However, I will be brutally honest, the customer support is very average, their IT system sucks and the user interface is very archaic – typical of a big 4 banking system, and the opposite of newer ‘neobanks’ like Up bank. I have also been locked out of funds from my savings account for days at a time when their system goes down. When I tried to get support in person from an NAB bank branch, they wouldn’t help me. This could make a great account for sticking your mojo account (emergency) funds in to make it hard to get to unless absolutely necessary (and then keeping the linked debit card somewhere handy) but I just can’t see myself using them full time as a transaction account. Of course, if it was a real emergency, you’d probably want quick access to that cash.
They also aggressively market online for home-loans and offer some pretty amazing rates – I’m sure you are all familiar with the green advertisement bars for U Bank popping up on Google Ads or banners all over various websites and social media pages. This is something that worries me – if a product is good enough, it shouldn’t really need to waste money advertising itself – should it?
In August 2022, uBank took over 86400 smart bank (both owned by NAB) and merged to become a new, rebranded uBank using the 86400 IT systems. I noticed an immediate improvement in uBank and have not had an issue with being locked, moving money around or using the transaction card since, so I think it is a serious contender to pick to set up your barefoot accounts.
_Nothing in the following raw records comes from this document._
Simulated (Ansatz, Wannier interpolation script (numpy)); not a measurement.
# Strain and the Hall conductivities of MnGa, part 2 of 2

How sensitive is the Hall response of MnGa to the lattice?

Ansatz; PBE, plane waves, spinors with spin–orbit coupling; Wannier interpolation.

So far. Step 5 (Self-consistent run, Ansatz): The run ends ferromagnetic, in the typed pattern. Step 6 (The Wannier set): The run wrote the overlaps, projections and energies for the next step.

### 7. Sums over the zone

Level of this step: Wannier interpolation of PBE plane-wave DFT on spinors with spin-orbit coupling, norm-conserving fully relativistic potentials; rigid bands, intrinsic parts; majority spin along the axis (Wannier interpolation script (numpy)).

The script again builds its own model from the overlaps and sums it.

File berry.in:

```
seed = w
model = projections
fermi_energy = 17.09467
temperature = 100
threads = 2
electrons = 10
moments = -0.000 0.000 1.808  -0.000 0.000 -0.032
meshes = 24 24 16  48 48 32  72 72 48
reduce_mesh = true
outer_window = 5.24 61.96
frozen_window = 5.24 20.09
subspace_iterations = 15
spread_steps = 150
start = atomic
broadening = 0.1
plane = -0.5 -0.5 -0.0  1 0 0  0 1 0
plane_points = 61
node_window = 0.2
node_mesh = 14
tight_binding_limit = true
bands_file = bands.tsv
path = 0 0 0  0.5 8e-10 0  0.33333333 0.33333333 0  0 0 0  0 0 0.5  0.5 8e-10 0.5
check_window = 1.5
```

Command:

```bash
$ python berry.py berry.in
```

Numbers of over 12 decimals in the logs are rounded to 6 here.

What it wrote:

ME Bank, or Members Equity Bank, is actually owned by a conglomerate of 26 different Superannuation funds, which is really interesting. This includes AustralianSuper, UniSuper, Cbus, HESTA, and Hostplus. It actually used to be called ‘Super member home loans’, and has been around since 1994 where it has had a few mergers with other financial services organisations. They are also massive, managing over (AUD) $27 Billion worth of assets. They only have a few offices and follow the structure of most modern online banks, but still employ over 1800 people.
They offer competitive interest rates for online bank accounts, as well as home loans and other financial products.
I’ll be honest here – I haven’t had much experience with Me Bank at all! I opened a transaction and an online savings account when it was competitive with ING bank and I had a significant emergency fund saved in cash ($80,000!) – However, I invested this money into a mix of shares and a deposit on a property and when I realized I was only keeping a few thousand in my emergency fund, suddenly it seemed like to much effort to have multiple online savings accounts. The 12 cents per month difference in interest that I would be gaining over ING did not sway me and I didn’t want yet ANOTHER bank account I needed to keep track of, so I didn’t bother doing anymore with my account.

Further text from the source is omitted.